I hope that you will agree with me though that this is just the tip of the iceberg.
How that force plays out on the real ocean surface and internally below that surface is where the complexity and interest really lies.
Bart,
“The the rod is canceling the attractive force on the Earth via compressive forces.”
Nonsense. The water on the surface of the Earth does not know anything about the existence of my imaginary rod. The water only reacts to net acceleration forces acting on it. What makes the second tidal bulge in an orbiting system is indeed centrifugal acceleration around the barycenter.
lsvalgaard says:
February 15, 2014 at 1:58 pm
Are you laboring under the presumption that I am claiming something along the lines of stevefitzpatrick, that the bulge is only symmetric due to the centripetal acceleration? If so, you can see that, that is incorrect from the recent posts.
Mike M says:
February 15, 2014 at 1:52 pm
“My ORIGINAL question: If earth’s orbital velocity around the sun slows down it will:
A) Go closer to the Sun
B) Go further away from the Sun
Answer the question, A or B?”
The answer you seek is in Google.
http://lmgtfy.com/?q=Speeding+up+and+slowing+down+in+orbit
https://howthingsfly.si.edu/media/speeding-and-slowing-down-orbit
“So, if there is any long term cyclical behavior in the tides, and it is found to coincide with climate cycles, then tidal methods could provide a reliable mechanism to predict climate change.”

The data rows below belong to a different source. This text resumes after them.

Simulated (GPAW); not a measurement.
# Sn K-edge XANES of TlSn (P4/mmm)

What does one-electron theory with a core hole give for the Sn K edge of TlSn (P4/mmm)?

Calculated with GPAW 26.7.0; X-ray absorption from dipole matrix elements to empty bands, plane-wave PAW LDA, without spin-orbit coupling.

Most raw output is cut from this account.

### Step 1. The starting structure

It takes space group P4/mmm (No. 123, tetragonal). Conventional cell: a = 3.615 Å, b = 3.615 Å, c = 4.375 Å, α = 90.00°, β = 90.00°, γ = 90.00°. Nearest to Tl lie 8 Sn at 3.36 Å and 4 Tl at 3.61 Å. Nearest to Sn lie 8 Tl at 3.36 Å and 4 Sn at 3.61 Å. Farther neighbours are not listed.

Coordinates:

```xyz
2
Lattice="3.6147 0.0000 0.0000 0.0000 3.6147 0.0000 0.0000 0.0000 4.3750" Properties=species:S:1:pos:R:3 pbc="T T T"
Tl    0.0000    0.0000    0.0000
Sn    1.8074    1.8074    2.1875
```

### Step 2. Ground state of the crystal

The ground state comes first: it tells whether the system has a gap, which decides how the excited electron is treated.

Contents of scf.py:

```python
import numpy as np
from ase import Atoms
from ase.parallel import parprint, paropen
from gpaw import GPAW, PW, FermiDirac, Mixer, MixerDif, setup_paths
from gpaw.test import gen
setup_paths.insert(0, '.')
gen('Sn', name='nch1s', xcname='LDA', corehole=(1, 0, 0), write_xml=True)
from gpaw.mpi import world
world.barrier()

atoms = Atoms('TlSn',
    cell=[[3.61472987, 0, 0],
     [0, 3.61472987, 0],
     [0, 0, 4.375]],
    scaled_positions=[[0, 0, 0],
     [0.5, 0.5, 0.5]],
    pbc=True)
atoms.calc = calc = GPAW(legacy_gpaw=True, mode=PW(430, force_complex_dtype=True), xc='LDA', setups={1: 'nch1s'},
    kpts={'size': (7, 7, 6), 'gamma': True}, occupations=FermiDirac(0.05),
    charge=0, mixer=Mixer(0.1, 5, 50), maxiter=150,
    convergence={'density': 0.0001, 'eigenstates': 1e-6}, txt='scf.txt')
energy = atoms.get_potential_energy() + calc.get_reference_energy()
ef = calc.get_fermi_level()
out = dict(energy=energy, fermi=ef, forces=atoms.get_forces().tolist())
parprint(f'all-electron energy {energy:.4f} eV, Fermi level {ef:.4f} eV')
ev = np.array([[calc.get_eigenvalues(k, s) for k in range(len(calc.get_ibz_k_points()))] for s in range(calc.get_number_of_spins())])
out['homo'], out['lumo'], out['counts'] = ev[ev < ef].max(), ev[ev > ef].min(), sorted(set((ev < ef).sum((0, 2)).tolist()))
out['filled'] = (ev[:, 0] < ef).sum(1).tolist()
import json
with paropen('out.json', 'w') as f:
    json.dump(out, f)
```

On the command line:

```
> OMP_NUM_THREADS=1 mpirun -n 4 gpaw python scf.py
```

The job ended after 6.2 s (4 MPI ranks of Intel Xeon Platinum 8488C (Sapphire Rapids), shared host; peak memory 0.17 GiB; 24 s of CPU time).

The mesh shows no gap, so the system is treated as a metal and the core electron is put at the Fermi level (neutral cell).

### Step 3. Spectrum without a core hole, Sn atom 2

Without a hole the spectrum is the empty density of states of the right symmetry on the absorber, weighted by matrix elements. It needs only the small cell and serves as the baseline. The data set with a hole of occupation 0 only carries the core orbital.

what like lunar declination affecting Indian Ocean you mean?
http://climategrog.wordpress.com/?attachment_id=774
this comes from a movement of water in and out of tropical Indian.O.
http://climategrog.wordpress.com/?attachment_id=777
That implies non linear feedbacks in tropics compensate when warm water is moved in and out.
stevefitzpatrick says:
February 15, 2014 at 2:10 pm
“The water on the surface of the Earth does not know anything about the existence of my imaginary rod.”
Then, it is an alien entity which destroys the analogy. The water on the surface of the Earth clearly experiences the gravity field pulling on the Earth.
“The water only reacts to net acceleration forces acting on it.”
Acceleration relative to what? To the acceleration of the Earth. If your Earth is not accelerating, then your analogy is off the mark.
“What makes the second tidal bulge in an orbiting system is indeed centrifugal acceleration around the barycenter.”
Sorry, no.
RichardLH says: ,….
Reducing velocity AT A GIVEN ORBITAL RADIUS, (the whole basis of my contention) = less energy = go closer to the sun, (yeah, it will speed up tangentially because gravity is stronger but it’s overall orbital energy will be LOWER; it has to be.
RichardLH says: ,….
What do astronauts do to come back to earth? Speed up?
Bart says:
February 15, 2014 at 2:12 pm
Are you laboring under the presumption that I am claiming something along the lines of stevefitzpatrick,
I’m not sure what misconception you are laboring under, but to clarify things “consider a non-rotating body falling straight into the Sun from infinity [no orbital ‘sideways’ movement]. Calculate for us what the tidal height would be for that body according to what you are laboring under.
lsvalgaard says:
February 15, 2014 at 12:30 pm
“The closer the Earth would be to the Sun, the faster it would go, but the orbital speed has nothing to do with the tides.”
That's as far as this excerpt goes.